Breakfast

My mother would have been 92 today. I just wanted to mention a few things that were never mentioned at her funeral.

She was 13 when the second world war broke out and served first as a Land Girl and then in the Royal Observer Corps. The highlight of the week was the dance in Bury St Edmunds on a Saturday night to which she and her sisters would cycle. Suffolk was populated by RAF airbases at the time. There was no shortage of dancing partners. It was at one such dance in 1945 when she met Dad. He was stationed at Shepherd’s Grove.

Her father called her ‘Wig’ because she had such a wonderful head of curly hair. I never knew her grow it long, although photos show her with long hair. She and her sisters had to go out looking for rainwater in order to have a hair wash.

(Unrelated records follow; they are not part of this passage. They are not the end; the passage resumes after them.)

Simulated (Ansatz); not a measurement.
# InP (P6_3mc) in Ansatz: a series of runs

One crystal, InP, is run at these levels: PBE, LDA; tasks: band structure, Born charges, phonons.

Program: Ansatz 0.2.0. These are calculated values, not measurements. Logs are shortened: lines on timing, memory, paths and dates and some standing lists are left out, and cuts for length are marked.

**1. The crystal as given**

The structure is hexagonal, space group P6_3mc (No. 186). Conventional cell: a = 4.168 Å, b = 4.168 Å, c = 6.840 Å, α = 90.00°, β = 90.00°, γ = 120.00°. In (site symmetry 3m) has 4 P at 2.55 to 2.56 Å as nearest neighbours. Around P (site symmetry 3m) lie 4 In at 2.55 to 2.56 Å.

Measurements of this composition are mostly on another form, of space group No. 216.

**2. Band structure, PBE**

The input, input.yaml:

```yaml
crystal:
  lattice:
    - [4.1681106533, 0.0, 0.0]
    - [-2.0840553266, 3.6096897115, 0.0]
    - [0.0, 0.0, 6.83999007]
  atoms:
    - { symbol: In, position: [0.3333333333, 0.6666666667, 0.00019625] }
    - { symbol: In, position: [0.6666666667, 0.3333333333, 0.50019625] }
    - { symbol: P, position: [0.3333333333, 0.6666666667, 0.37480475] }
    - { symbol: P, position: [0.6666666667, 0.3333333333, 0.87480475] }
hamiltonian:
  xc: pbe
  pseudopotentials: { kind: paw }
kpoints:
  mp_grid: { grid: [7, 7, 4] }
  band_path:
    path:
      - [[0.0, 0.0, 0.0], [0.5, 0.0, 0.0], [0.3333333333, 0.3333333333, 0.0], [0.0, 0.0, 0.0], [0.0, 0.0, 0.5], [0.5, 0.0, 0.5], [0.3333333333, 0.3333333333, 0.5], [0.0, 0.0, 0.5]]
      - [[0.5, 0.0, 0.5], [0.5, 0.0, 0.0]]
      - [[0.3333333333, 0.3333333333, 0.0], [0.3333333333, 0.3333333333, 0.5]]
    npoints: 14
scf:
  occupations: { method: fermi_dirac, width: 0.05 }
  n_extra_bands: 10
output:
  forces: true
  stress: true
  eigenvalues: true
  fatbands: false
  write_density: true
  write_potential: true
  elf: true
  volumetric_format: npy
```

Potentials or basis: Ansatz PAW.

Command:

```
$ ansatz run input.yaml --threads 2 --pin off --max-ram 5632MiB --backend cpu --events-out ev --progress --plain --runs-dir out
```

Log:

I don’t know about Bridge Farm in Ixworth where she grew up but her Mum’s place in Mildenhall where we sometimes went in summer did not have flushing water. We had to go outside to a privy.

Mum remembered her father catching rats in the farmyard. He always warned about cornering rats. They could fly at your throat.

My Uncle David remembered that on the afternoon of Mum and Dad’s wedding, everyone played games on the lawn outside Bridge Farm. He would only have been around 6 or 7 at the time.

Mum and Dad moved into the house in Strood which my paternal grandfather had used as a fish and chip shop. At first they rented, but fell behind with the rent. Dad always used to fear coming home and finding Mum and me sitting out on the step with all the belongings. He had a stroke of luck and won something on the Pools which enabled him to pay off debts and get a mortgage.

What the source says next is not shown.